The Dan Dennett Debate: Afterthoughts

In the aftermath of today’s debate with Dan Dennett, I find myself asking not “Who won?” but “What were we debating about? What was really at stake in this discussion?”

In one sense, it’s enough that it happened. I don’t know of any place on the web where you can see Dan in dialogue with a moderate, reflective, religious person. But that’s only step one. The harder question is how to interpret what happened.

Dennett supporters are already posting on the web to say what they thought it was about. One points out that I do not share the assumptions of most analytic philosophers, and hence fail to pass the test for analytic orthodoxy. Both in the debate and in Mind and Emergence (chap. 4), for example, I use the work of analytic philosophers in ways different from what they intended. But surely that isn’t what was at stake in today’s discussion. Other bloggers may question whether I made any errors in describing evolutionary theory; perhaps they’re arguing that, if I did, that proves that evolution and theism are incompatible. But, again, surely that was not the real topic of the debate.

John Cobb comments, “[Dennett’s] view that worldviews have no practical importance expresses a provincialism that is really inexcusable. Surely comparative cultural studies are not wholly absent from the contemporary university.” That comment comes closer.

What was at stake today was not whether theism and atheism are finally identical; surely that much is beyond dispute. Instead, what most divided Dennett and me was the question whether in the end worldviews make any difference. Dan is prepared to call religion “benign” — which means: not outright malignant — when it supports values that he endorses. (His friend Richard Dawkins would not give as much ground.) Beyond that, however, religion is of little interest to him. For religious believers like me, by contrast, religious belief is never reducible to the moral convictions it supports or the behaviors it produces. It functions as a entire world- and life-view, permeating all that I do, affecting how I see, interpret, and evaluate everything I encounter. It’s that truth that I sought to communicate this afternoon.

Dan Dennett and I will probably never agree on whether it’s probable that God exists. But I hope that those who view today’s debate online will ask themselves why it matters that we were defending different understandings of what ultimately exists. If we can’t even agree on the significant difference between the two speakers, and how that difference is revealed in our different ways of approaching a whole host of philosophical questions, we won’t begin to be able to evaluate the competing arguments for our different positions.

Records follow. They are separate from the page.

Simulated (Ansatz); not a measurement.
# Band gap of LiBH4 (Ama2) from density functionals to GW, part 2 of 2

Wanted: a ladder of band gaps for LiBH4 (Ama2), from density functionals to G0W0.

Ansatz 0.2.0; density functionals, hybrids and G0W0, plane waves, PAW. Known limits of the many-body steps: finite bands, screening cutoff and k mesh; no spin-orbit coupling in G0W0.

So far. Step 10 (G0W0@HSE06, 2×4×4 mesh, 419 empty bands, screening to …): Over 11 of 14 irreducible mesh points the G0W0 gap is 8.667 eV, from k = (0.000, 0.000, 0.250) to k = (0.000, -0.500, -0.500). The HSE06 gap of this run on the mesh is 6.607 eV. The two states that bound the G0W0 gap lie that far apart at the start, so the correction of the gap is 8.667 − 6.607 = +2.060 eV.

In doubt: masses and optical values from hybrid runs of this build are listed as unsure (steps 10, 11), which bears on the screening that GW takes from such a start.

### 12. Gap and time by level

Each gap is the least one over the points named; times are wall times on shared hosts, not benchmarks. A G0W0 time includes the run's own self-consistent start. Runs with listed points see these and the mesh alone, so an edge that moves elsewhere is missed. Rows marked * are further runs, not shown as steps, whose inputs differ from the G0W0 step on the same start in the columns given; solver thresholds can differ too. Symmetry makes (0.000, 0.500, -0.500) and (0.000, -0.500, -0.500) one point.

Watch the debate online here.

Published by Philip Clayton on 14 Feb 2010

The Dan Dennett Debate: Thoughts Beforehand

So it’s official: Dan Dennett has agreed to do a debate when he’s at Claremont this coming Tuesday, February 16, from 2-3pm. It will take place in Albrecht Auditorium, at 10th St. and Dartmouth Ave. on the campus of Claremont Graduate University. Should be a good audience…

I saw a student flyer that began “Okay, so a New Atheist and a Christian Theologian walk into a bar…”

This will be an open-ended conversation. The flyer says simply “Science, Philosophy, Theism.” Here’s a face-to-face meeting of a Christian philosopher and theologian, one who endorses evolution and works extensively on science-religion isses, with the leading philosopher among the New Atheists — one who proudly describes himself as “one of the four horsemen of the Apocalypse.” We’ll take on the question: is there any real (argumentative) common ground between our two positions?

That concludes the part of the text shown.